Search code examples
apache-kafkaapache-beamapache-beam-ioapache-beam-kafkaio

Apache Beam ReadFromKafka vs KafkaConsume


I'm working with a simple Apache Beam pipeline consisting of reading from an unbounded Kafka topic and printing the values out. I have two flavors of this. This is done via the Flink Runner.

Version 1

  with beam.Pipeline(options=beam_options) as p:
        (p
         | "Read from Kafka topic" >> ReadFromKafka(
                    consumer_config=consumer_config,
                    topics=[producer_topic])
         | 'log' >> beam.ParDo(LogData())

This one uses from apache_beam.io.kafka import ReadFromKafka (i.e. the default implementation that comes with Apache Beam).

Version 2

   with beam.Pipeline(options=beam_options) as p:
        (p
         | "Read from Kafka topic (KafkaConsumer)" >> KafkaConsume(
                    consumer_config={
                        "topic": producer_topic,
                        'auto_offset_reset': 'earliest',
                        "group_id": 'transaction_classification',
                        "bootstrap_servers": servers,
                    })

This one is using Beam nuggets:

from beam_nuggets.io.kafkaio import KafkaConsume

I have configured the Kafka producer to produce an element every 1 second.

What I've observed is that when I consume from ReadFromKafka (version 1), the elements get produced around 4-6 seconds apart, and are batched together.

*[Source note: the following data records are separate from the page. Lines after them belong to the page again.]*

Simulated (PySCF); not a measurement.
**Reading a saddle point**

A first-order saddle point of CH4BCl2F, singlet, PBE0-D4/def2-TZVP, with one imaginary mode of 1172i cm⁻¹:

On the other hand, if I tried the same thing with KafkaConsume (version 2), then I get elements as they are produced (i.e. every second), which is exactly the behavior I expected.

I have tried to make the consumer_config to be the same for both, but it doesn't seem to have any effect on version 1.

Now, I would like to stick to version 1 because that gives me proper metrics in the Flink UI, while version 2 works better, I don't get any metrics in Flink (everything is reported as 0 bytes received / 0 records received).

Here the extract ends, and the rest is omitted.